Whether we would like to admit it or not, there will always be someone hateful in our lives. It might be a friend, a family member, a roommate, a romantic partner, a business partner or even you.
Recently, I learnt a few more things about haters that I would like to share with you:
1. Hurt people hurt people
I found myself recently being a hater towards a Musician/DJ/Producer who would frequent a yoga studio that I used to teach at in Los Angeles. All of the hate that I had accumulated towards men, I had placed on him because it was easy. It was easy to hate a man who publicly isn’t the kindest to woman because he was the biggest target. He has a platform and millions of followers on Instagram. The hateful part of me was jealous that he could spread the message of tearing women down. I found myself saying nasty things about his character until one day, I realized that I didn’t even know him so how can I be so hateful towards him? I was so harsh on him and being harsh leads to hate. Hate is a burden that I don’t want to carry. So, I sent him an apology letter and wish him the best. I needed to look within myself to see what wasn’t healed. He is not responsible for something that other men have done to me. He doesn’t deserve to be the recipient of hate.

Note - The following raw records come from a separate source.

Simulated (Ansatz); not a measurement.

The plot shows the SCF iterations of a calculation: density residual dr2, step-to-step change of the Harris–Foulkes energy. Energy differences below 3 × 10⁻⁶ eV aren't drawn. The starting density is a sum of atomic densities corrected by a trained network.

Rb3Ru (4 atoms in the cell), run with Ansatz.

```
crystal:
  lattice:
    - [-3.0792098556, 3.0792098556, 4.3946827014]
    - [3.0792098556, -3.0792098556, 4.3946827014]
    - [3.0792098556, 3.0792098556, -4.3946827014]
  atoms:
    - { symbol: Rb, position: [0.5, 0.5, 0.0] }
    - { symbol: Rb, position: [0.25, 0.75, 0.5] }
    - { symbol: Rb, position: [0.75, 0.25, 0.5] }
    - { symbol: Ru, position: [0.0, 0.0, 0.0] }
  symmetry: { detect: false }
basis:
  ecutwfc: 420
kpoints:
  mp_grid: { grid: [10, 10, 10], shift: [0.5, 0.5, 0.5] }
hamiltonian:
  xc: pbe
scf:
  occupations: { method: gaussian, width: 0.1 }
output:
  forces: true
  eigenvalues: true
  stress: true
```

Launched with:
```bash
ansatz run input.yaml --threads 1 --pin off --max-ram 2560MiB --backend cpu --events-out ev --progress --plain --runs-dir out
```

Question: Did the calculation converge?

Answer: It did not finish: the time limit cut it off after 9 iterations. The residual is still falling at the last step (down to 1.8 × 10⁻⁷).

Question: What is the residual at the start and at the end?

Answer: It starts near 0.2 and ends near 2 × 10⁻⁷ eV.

2. Not everyone will celebrate you.
Lately, I have come to terms with the fact that not everyone will be happy for my achievements because they don’t have to be. They don’t have to be happy for me. In addition, I have learnt that people who have nothing to celebrate in their own lives are more likely not to celebrate yours. People are dealing with themselves and their own lives, and usually how they feel about you has nothing to do with you. It is an extension of how they feel about themselves.
3. Not everyone wants the best for you.
In an ideal world, everyone is rooting for each other but that is not reality. The world we live in is full of love and light; however, there is hatred and darkness too. All of us make a daily choice of what we will choose to embrace each day and some people choose darkness and hatred. With darkness comes negativity, being mean, lies and wrongdoing. We cannot expect everyone to be at their best or to be rooting for us, we can only expect the best from ourselves. How other people choose to behave is how they have chosen to behave. If they see the light, great! If they don’t, great too! Life goes on.
4. It’s not personally.
Like I said before, people are dealing with themselves and not everyone knows how to overcome incompetence, Ego, self-hatred, betrayal and negativity. Most people will unleash it right onto someone else after it has happened to them. Even some of the most ‘personal’ attacks of hatred are an extension of where that person is at mentally, physically and emotionally, don’t take it personally. Everyone is at a different place in their lives and some are not inclined to be better people. Love them from a distance and let them go, they are not your problem to deal with or you will find yourself taking on someone else’s negativity, hurt and pain.